Page 1 of 2

last check status

Posted: Thu Sep 04, 2014 10:24 am
by vvz
Hello!
I remarked that on my nagios web-interface in "Last Check" column (Service Status Details window) I have records with time stamps well behind current time.
I googled the problem and got to know that it is a problem with files in /var/log/nagios/spool/checkresults/ folder.
My question is - shall (can I) I delete all files in the folder to fix the problem? any other steps to do?
Thank you

Re: last check status

Posted: Thu Sep 04, 2014 11:19 am
by slansing
It may not have to do with those files, it could be that your system time, or php time, or a combination of both are off. So lets check the basics first, what is the output of:

Code: Select all

grep 'date.time' /etc/php.ini
hwclock
date
And what is your current timezone?

Re: last check status

Posted: Thu Sep 04, 2014 11:26 am
by vvz
$sudo grep 'date.time' /etc/php.ini
$ sudo hwclock
Thu 04 Sep 2014 12:18:55 PM CLT -0.937417 seconds
$ sudo date
Thu Sep 4 12:24:21 CLT 2014

Re: last check status

Posted: Thu Sep 04, 2014 11:33 am
by slansing
What is the current time on your workstation? And how far off are the results in the web interface? Well behind can be a relative term. :) It does look like you have a bit of drift present on your system that we can fix up with NTP. I'm more curious to know how far off the results are though, is this across the board? Or only on specific checks?

Re: last check status

Posted: Thu Sep 04, 2014 12:04 pm
by vvz
the nagios server itself located in Chile and curren time on server was 12:18 when I ran commands you asked me.

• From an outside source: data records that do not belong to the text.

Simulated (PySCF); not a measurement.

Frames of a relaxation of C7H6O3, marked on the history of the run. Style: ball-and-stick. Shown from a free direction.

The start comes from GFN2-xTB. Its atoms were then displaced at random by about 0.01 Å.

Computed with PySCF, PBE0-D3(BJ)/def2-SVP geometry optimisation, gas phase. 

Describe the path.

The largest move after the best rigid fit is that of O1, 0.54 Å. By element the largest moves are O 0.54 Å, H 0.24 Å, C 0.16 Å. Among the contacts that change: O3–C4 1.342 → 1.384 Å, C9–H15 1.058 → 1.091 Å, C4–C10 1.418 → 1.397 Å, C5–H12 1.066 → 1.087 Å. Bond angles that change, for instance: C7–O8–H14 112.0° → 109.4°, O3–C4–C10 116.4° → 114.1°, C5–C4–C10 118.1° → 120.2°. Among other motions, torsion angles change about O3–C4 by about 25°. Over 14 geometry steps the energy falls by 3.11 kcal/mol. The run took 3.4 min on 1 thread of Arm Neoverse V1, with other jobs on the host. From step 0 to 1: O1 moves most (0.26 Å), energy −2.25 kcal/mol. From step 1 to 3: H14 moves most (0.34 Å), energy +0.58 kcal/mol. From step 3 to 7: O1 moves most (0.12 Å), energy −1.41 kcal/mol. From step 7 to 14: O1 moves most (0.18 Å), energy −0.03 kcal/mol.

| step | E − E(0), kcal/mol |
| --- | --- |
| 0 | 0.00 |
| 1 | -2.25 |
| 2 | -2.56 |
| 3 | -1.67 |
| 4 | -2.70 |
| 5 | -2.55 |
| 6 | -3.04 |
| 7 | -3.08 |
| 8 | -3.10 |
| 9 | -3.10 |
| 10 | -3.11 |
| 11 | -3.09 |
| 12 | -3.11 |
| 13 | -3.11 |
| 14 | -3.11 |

The difference between current time and records on web interface was about 6 hours. I monitor 11 boxes with 117 services in Chile. I am not able to tell you exactly how many of those were behind (I've restarted nagios about an hour ago), but not 2 or 4 of services were behind, about 50% of them.

As I mentioned I've restarted nagios an hour ago and now my current time on server 12:44 and about 50% of services have 12:34, 12:33 in the column.

One more I should mention (it may make your task easier), everything was just perfect with nagios, but about a week ago the server crashed because of our programmers. it wasn't nagios problem, another reason. They were testing internal soft on the server and filled completely the hard drive, nagios is running on. 100%. No space at all. (they were given another drive to make their tests, do not ask me why they didn't use it). After that I met the problem with time stamps. And another problem (I believe there is a link between ) - for one box notification markers are up and down. Nobody touched config files. I've checked - notifications are enabled in configs. but periodically on web interface some services are marked with disabled notifications. After a few minutes services are marked with enabled notifications. I don't do anything, just monitor the web interface. When I click on particular service ang go to service window - Service State Information window - sometimes I can see Notifications:enabled, sometimes:disabled.

I've already installed nagios on dedicated server and I just use the situation to be more familiar with nagios troubleshooting. For now I just need to connect asterisk to a new nagios instance.
How safe is to delete files fron checkresults folder? As far as I understand nagios creates them automatically... right?

Re: last check status

Posted: Fri Sep 05, 2014 11:42 am
by sreinhardt
You are correct, nagios does create them automatically and removing them should be just fine. It will cause the loss of a few check results if any are stored there. I really don't know if this is going to resolve your issue though, 9/10 times, its a mismatch between mysql, php, system, and nagios timestamps that cause this, especially since this is a repeatable item. However clearing these won't hurt anything, so go for it.

Re: last check status

Posted: Fri Sep 05, 2014 11:56 am
by vvz
I've stopped nagios server and NSCA, moved to checkresults\ and what I can see there that periodically files are added there, even nagios is stopped. The owner of files is nagios user. For a few seconds folder is empty and then new files appear there. mysqld? shall I stop it too?

Re: last check status

Posted: Fri Sep 05, 2014 12:00 pm
by vvz
I guess it is apache, who adds them

Re: last check status

Posted: Fri Sep 05, 2014 2:28 pm
by sreinhardt
Yes they can be added via apache or anything else that would want to send a result to core. Mysql, as you seem to have found, should not be the culprit there.

Re: last check status

Posted: Fri Sep 05, 2014 2:35 pm
by vvz
after 20 min break in nagios process and deleting all files in checkresults all active checks are working normally now, the last problem is passive checks -they were not updated for the last 3 hours, according to web interface.

working on right now

Thank you for your help. I believe we can close this thread